Tuesday, June 23, 2009

Religion as a Service

Okay a few weeks ago I had a brain-wave for a new business. What do you really need for a business to take off in the "as a Service" space?
  1. It needs to be 80%+ commodity
  2. You need a large customer base
  3. You need the end customer to add their own differentiation
Above all I wanted a business that would be a much higher margin one than simply a SaaS business, which meant including the actual business process work as well.

Hence the idea for "Religion as a Service". Focusing initially on the Abrahamic religions (where lets face it around 80% of the rules and processes are the same) this would expand to enable a more active selection of deity (or alien race) and a greater degree of customisation around the rules of your newly created faith.

Religion as a Service goes far beyond simply providing you with a customised version of your "one single book that has all the truth in it" to actually providing you with a modern industrialised solution to your religion's needs. This includes
  1. A multi-language call centre to handle donations
  2. A set of "white-labelled" preachers who can be branded to your own faith (for cheaper religions this can be mutualised if the demand isn't there yet)
  3. An "avoid damnation" generic TV show including presenter with amazing hair that can be tailored to your religious target market
  4. Believers on Demand - a set of white labelled individuals from your core demographic to create the impression of an already thriving faith
  5. iPhone versions of your sacred text
  6. Place of Worship in a box - a high value service that converts buildings into a faith centre, in a similar manner to the successful "Irish pub in a box" model
  7. PR support to help you claim discrimination and subjugation
All of this is backed by a robust IT and BPO solution that handles training, indoctrination, HR, payroll, finance and accounts.

Because "Religion as a Service" isn't limiting itself to a single religious ideal it will be able to offer dramatically cheaper costs than establishing your own religion from scratch. For people looking to establish a new evangelical Christian sect for instance you can be up and running in a matter of hours and proclaiming yourself to be the 2nd coming of Christ without all of the massive overheads that this normally entails.

People with more demanding needs, for instance wanting to create a full church for the flying spaghetti monster, are still able to leverage the underlying resources and staff of RaaS but will need to invest more in the customisation of the central "core text", as this is however simply a reference volume and our staff are supported by the very latest holy knowledge management tools even the most esoteric demands can be met and scaled. This means that your local Cargo cult can rapidly be turned into a world wide phenomenon.

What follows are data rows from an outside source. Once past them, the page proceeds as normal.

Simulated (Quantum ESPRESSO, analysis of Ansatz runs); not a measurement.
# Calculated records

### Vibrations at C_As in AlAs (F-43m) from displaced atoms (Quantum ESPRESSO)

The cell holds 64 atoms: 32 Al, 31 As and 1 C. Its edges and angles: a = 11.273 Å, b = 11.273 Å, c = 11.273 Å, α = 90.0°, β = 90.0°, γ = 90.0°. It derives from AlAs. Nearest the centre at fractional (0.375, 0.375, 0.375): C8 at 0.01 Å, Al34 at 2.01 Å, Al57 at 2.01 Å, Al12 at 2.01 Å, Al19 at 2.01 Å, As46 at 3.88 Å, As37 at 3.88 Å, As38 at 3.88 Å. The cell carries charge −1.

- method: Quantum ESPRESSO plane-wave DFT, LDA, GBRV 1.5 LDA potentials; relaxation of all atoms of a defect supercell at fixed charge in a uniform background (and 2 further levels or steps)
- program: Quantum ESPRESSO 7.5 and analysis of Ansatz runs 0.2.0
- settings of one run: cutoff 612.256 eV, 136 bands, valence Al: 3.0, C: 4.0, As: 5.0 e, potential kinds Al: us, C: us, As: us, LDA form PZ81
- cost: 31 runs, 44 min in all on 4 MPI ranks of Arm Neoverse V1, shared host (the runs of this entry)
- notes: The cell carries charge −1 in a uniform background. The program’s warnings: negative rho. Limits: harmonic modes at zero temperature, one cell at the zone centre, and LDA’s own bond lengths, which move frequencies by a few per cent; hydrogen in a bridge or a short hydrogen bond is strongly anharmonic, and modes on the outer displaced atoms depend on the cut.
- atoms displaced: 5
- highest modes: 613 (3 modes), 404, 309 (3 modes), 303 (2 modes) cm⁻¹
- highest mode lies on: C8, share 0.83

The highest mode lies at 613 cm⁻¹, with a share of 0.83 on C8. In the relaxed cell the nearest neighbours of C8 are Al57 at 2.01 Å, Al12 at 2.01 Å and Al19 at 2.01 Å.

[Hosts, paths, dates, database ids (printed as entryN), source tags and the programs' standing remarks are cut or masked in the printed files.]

Religion as a Service's ability to leverage knowledge and resources across multiple faith channels means that it can offer new religions a much more efficient manner of scaling its followers and help a sect turn into a profitable business much more effectively.

Now all I need is a VC to fund it and I'm away.

Technorati Tags: ,

1 comment:

Unknown said...

Great post. You forgot one point.

8. Sales force on-demand - a band of roving "design-believers" you can influence with chachkes to accost unsuspecting pedestrians and motorists with language that is not immediately understandable to their targets.